Report: Obama Weighed Military Decisions Against Political Concerns

Report: Obama Weighed Military Decisions Against Political Concerns

As the scheduled 2014 draw-down of U.S. troops in Afghanistan draws closer, a report of how Obama leaned on a select group of political operatives for foreign policy decisions–including decisions relating to Afghanistan–has been released.

This report seems to confirm fears that Obama has approached foreign policy in ways similar to those followed by Presidents John F. Kennedy and Lyndon Baines Johnson during the Vietnam War. Like JFK, Obama had a brain trust through whom all decisions were “funneled.” And like LBJ, decisions were then made (or not made) based on how they would impact the political climate at home. 

According to the report, during Obama’s first term: 

The president had a truly disturbing habit of funneling major foreign policy decisions through a small cabal of relatively inexperienced White House advisors whose turf was strictly politics. Their primary concern was how any given action in Afghanistan or the Middle East would play on the nightly news, or which talking point it would give Republicans.

Because this tact was followed, promises of a 2014 troop draw-down have been promulgated to appease Americans who are tired of war. Yet the reality is that an undetermined number of troops, special forces, drones, and operators will remain in Afghanistan long after 2014. 

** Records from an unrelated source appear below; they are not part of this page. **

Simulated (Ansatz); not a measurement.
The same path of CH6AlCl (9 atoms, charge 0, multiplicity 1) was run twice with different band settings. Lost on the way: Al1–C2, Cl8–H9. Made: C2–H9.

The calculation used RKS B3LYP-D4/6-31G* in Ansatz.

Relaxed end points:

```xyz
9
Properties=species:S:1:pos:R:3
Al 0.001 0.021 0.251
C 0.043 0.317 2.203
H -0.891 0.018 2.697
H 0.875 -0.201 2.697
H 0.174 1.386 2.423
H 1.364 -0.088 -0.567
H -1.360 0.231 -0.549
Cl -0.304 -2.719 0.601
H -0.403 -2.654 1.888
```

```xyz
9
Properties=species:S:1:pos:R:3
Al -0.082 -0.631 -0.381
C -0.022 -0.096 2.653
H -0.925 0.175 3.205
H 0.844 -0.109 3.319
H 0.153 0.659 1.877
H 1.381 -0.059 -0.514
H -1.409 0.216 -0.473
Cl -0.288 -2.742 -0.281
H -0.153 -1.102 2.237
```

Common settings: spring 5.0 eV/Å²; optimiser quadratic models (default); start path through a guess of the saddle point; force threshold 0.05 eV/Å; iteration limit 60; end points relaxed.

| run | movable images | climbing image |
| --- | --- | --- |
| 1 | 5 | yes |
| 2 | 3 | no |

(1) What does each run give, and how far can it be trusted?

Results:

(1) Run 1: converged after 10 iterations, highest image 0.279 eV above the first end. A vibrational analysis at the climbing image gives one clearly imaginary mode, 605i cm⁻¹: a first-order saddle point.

In saying one thing but doing another, the Obama administration has told the American people exactly what they want to hear, just as LBJ did from 1963 until the TET Offensive in January 1968. And because of this, the war in Afghanistan will still be there for the next administration to end, just as LBJ left Vietnam for Richard Nixon to deal with. 

As the report says, what is perceived as foreign policy prowess on Obama’s part is really not so much “about accomplishments in Afghanistan or the Middle East” as it is “with how U.S. actions in that region have been reshaped to accommodate partisan political concerns.”